Like Ian, I was trying to quantify coupling so that we can understand what constitutes a tightly or a loosely coupled system and we can have some approach to measure it and therefore have a method to decide between design trade-offs in satisfying the various requirements of our distributed systems. While Ian presents a conceptually clean two-dimensional picture, I felt the true story involves multiple interacting dimensions.
While I was researching this, I happened to find a book extract which covers what I wanted to say and more. The full extract is well worth reading, but is summarised in the following table:
Level | Tight Coupling | Loose Coupling |
Physical coupling | Direct physical link required | Physical intermediary |
Communication style | Synchronous | Asynchronous |
Type system | Strong type system (e.g., interface semantics) | Weak type system (e.g., payload semantics) |
Interaction pattern | OO-style navigation of complex object trees | Data-centric, self-contained messages |
Control of process logic | Central control of process logic | Distributed logic components |
Service discovery and binding | Statically bound services | Dynamically bound services |
Platform dependencies | Strong OS and programming language dependencies | OS- and programming language independent |
Here we have no less than seven dimensions to the coupling equation.
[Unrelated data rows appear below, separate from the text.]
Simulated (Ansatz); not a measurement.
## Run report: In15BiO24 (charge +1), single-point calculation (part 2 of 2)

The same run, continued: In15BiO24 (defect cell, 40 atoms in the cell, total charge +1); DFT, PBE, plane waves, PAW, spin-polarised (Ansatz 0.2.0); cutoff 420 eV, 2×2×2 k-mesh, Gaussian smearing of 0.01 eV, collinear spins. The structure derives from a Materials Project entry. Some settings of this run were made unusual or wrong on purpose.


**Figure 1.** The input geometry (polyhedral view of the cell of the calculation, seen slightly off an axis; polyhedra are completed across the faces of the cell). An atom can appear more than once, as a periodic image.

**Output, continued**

The final paragraph of this article highlights the costs of loose-coupling (and only some of the benefits).
However, in most cases, the increased flexibility achieved through loose coupling comes at a price, due to the increased complexity of the system. Additional efforts for development and higher skills are required to apply the more sophisticated concepts of loosely coupled systems. Furthermore, costly products such as queuing systems are required. However, loose coupling will pay off in the long term if the coupled systems must be rearranged quite frequently.
I think this understates the benefit. “Rearranged frequently” seems to only cover design-changes. But it should also cover “runtime rearrangement” such as partitioning across redundant components for the purpose of load-balancing and fault-tolerance. In such cases, “loose-coupling” provides significant value in higher uptime and scalability of distributed systems.
Update May 14, 2009: Richard Veryard has pointed me to his paper “Component Based Service Engineering” (subscription required) which discusses an even wider range of coupling beyond the technical layers into Process, Organizational and Business layers. The CBDi Wiki has a table summarizing all the coupling dimensions identified in Richard’s paper.
One section of the paper struck a chord with me:
How can we have loose coupling and hard-wiring at the same time? The answer comes as soon as we recognize that coupling is multidimensional or multilayered. My head is connected (coupled) to the rest of my body in several different ways. Even if I could introduce some technology to decouple the nervous system, that doesn’t allow me to remove my head….With Web Services, SOAP simply removes one set of the hard-wired connections. Other forms of coupling remain.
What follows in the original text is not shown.